Kenneth W. Mack, Professor of Law at Harvard Law School:
Title II was preceded by the sit-in movement of the early 1960s, which caused many Americans of egalitarian racial beliefs to sympathize with the point of view that got Rand Paul into so much trouble. During the sit-ins, young people entered restaurants and other public accommodations, and refused to leave when they were denied service, causing the proprietors to invoke apparently race-neutral trespass laws (rather than segregation statutes) to eject them. The sit-in protesters claimed that to refuse them service in an institution otherwise open to the public was a denial of their basic humanity as American citizens. The proprietors took the position that Paul seemed to endorse, that their basic rights as property owners allowed them to refuse service to anyone they pleased. Which side was correct? Predictably, white racists sympathized with the proprietors, but others did as well.
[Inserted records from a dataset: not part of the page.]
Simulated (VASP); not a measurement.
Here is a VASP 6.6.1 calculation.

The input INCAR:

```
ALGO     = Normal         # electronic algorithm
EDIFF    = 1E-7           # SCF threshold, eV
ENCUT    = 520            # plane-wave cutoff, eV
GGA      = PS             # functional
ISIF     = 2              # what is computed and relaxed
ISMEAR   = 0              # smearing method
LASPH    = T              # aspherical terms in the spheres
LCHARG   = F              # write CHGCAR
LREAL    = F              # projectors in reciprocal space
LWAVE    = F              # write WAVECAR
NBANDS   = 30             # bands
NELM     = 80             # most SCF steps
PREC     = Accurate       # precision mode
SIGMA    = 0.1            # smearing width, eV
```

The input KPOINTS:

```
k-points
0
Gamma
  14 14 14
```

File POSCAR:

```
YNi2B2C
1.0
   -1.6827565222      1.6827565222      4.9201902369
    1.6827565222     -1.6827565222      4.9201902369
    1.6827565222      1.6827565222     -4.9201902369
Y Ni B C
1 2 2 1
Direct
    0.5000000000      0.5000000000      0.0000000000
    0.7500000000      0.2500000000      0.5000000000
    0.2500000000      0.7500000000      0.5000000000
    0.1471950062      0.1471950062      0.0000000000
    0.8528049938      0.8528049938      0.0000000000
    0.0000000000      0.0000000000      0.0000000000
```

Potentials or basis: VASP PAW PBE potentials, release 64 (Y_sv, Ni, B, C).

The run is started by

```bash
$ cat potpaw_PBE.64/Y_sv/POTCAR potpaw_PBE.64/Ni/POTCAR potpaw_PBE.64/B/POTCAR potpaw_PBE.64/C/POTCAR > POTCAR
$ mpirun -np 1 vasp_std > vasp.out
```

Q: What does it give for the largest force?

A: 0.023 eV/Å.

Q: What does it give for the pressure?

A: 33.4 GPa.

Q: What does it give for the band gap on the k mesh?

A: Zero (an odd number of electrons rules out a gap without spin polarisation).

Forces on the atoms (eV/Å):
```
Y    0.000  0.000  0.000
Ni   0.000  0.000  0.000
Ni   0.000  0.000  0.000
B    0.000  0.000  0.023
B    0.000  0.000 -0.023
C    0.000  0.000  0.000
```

Attorney General Robert Kennedy himself cautioned that an overbroad public accommodations bill would make “a private business” into “an instrument of the State.”
Stop me if this sounds familiar, Canadian free speechers:
By 1964, many supporters of Title II simply felt that it was the right thing to do, as did most Americans. At that moment, to speculate about the constitutionality of the bill would simply bolster the cause of those who would employ any argument—good or bad—to block it.